Dollar Down Against Yen As US Tax Bill Struggles, Caixin PMI Noted
The dollar fell against the yen in Asia on Friday after Senate Republicans delayed voting on their tax bill as a setback forced them to patch up the plan only hours before a planned final vote and a manufacturing survey from China was downbeat.
The bill will be reworked and roll call votes are set for 11 a.m. on Friday, Senate Majority Leader Mitch McConnell said.
The Senate parliamentarian ruled Thursday that a fiscal "trigger," important to winning deficit-wary Sen. Bob Corker's support for the GOP plan, will not work under Senate rules.

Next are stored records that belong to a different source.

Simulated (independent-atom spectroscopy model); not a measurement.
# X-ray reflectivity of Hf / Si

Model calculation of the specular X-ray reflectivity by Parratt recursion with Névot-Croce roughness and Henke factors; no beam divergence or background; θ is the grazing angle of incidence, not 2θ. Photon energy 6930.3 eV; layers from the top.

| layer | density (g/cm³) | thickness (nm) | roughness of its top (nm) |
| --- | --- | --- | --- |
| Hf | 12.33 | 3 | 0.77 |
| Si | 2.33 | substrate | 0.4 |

China's manufacturing activity fell in November to the weakest pace in five months as input costs remained with the Caixin/Markit Manufacturing Purchasing Manager's Index down to 50.8 from 51.0 in October.
By contrast the official Purchasing Managers' Index (PMI) released on Thursday stood at 51.8 in November, compared with 51.6 in October.
Earlier, Japan reported household spending for October fell 2.0%, compared with a 1.4% decline expected on month and was flat, compared to a 0.4% dip expected on year. National core CPI rose 0.8% as expected and national CPI gained 0.2% as seen. The unemployment rate held steady at 2.8%.
The manufacturing PMI for November in Japan came in at 53.6, missing the with a 53.8 level expected.
The U.S. dollar index, which measures the greenback’s strength against a trade-weighted basket of six major currencies, eased 0.06% to 92.91.
Overnight, the dollar pared some of its losses against a basket of major currencies on Thursday amid signs that the recent slowdown in inflation could be transitory, strengthening the Federal Reserve's case to adopt a more aggressive monetary policy tightening path.
The dollar recovered some of its early session losses following a raft of data showing an improvement in manufacturing and the labor market, while the trend of slowing inflation subsided.
The Core Price Consumer Expenditure (PCE) Index – the Fed’s preferred measure of inflation – rose 1.4% in October year-on-year, compared to a 1.3% rise in the previous month, while September inflation was revised upward to 1.4% from 1.3%.
On the jobs data front, number of individuals who filed for unemployment insurance for the week ended Nov. 25, fell by 2,000 to 238,000.
Consumer spending, which accounts for more than two-thirds of U.S. economic activity, rose 0.3% in line with economists’ expectations.
The upbeat inflation report supported the Fed’s view that the slowdown in inflation was transitory, lifting expectations for more aggressive monetary policy tightening in 2018.
Sterling, meanwhile, continued to limit gains in the dollar amid Brexit-related positive commentary.